When H.R. 5973, the fiscal 2013 agriculture spending bill, cleared the House Appropriations Committee by voice vote on June 19, it contained a sentence saying no funds would be included for the operations and maintenance portion of Agriculture’s buildings and facilities account, along with a 35 percent reduction for the departmental administration staff offices.
“The funding levels provided in this appropriations bill continue to demonstrate how seriously this committee takes the responsibility to walk back discretionary spending,” said the committee report. “The committee’s actions to reduce spending on the many agencies, programs and activities funded in this bill will help address the nation’s debt, deficit and economic challenges.”
Two days later, the Office of Management and Budget issued a veto threat that focused primarily on charges that the Republicans’ bill violated the 2011 Budget Control Act and on proposed cuts in well-known programs such as rural development, nutrition and international aid. But in a little noted passage of the statement of Obama administration policy, OMB blasted the proposed cuts of $55 million and $9 million respectively in building maintenance and staff office deployment.
“Consistent with the administration's efforts to reduce administrative costs, the department is streamlining services and cutting expenses by closing unnecessary offices, reducing travel and printing, and consolidating information technology contracts. The committee proposal to eliminate O&M funding entirely and the deep cut in the USDA-wide staff offices would put an unrealistic burden on agencies,” OMB noted.

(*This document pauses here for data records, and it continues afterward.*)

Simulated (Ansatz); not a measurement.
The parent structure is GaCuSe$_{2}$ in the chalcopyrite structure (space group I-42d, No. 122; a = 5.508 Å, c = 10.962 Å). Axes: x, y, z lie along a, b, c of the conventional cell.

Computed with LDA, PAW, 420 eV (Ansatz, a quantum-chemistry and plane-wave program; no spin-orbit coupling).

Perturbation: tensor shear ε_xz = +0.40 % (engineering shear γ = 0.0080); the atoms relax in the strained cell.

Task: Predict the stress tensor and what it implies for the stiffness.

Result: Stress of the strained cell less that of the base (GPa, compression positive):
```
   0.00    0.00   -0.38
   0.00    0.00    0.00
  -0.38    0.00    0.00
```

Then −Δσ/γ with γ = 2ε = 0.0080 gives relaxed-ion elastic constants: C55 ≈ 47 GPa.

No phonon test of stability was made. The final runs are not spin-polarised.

The veto threat also protested House Republican plans to cut funding for salaries and expenses at USDA service centers connected to the Farm Service Agency, the Natural Resources Conservation Service and Rural Development.
“Each of these agencies has seen significant decreases in its administrative budget since 2010, which they have met through permanent staffing reductions using voluntary early retirement and separation authorities, delaying or eliminating the acquisition of important information technologies upgrades, office closures, and reductions for most other administrative expenses,” OMB said. “An additional 3 percent reduction could harm program delivery, delay rural economic development, and lead to longer waits for farm and home loans as well as assistance for farmers and ranchers.”
The Senate version of the agriculture spending bill, which cleared the Appropriations Committee in April, contains no such cuts. Its buildings and facilities budget of $241.3 million is split into three sections, rental payments, building security, and operations and maintenance. The Senate proposal matches the House proposal in the first two categories, but would allocate $52,169,000 for operations and maintenance, or about $3 million less than the president’s request as compared with zero in the House version.
When the president’s budget came out in February, the Agriculture Department asked for continuing funding in operations and maintenance to help with repairs, health and life safety issues and energy conservation in its two-building headquarters complex and George Washington Carver Center in Beltsville, Md. The department also asked for authority for the secretary to shuffle funds from previous years’ budgets as he consolidated offices and sought new efficiencies.
Just weeks before the fiscal 2013 budget was released, Agriculture Secretary Tom Vilsack announced that USDA was contributing to the Obama administration’s Campaign to Cut Waste by creating a Blueprint for Stronger Service. The plan will result in closures of 259 domestic offices, facilities and labs across the country, as well as seven foreign offices, for an estimated savings of $150 million annually.
Floor votes on the Agriculture appropriations bills will take place later in the summer, though the major farm authorization bill cleared the Senate this month and will be taken up by the House in July.
What is clear now is the department’s desire for continued and flexible funding as it reduces its facilities footprint does not fit with the deficit reduction plans of House appropriators. “This legislation,” said House Appropriations Chairman Hal Rogers, R-Ky., “represents a careful balance between fiscal restraint and responsible investments in programs to support an abundant and safe food and drug supply, promote U.S. interests in the global economy, and encourage economic development in our rural communities.”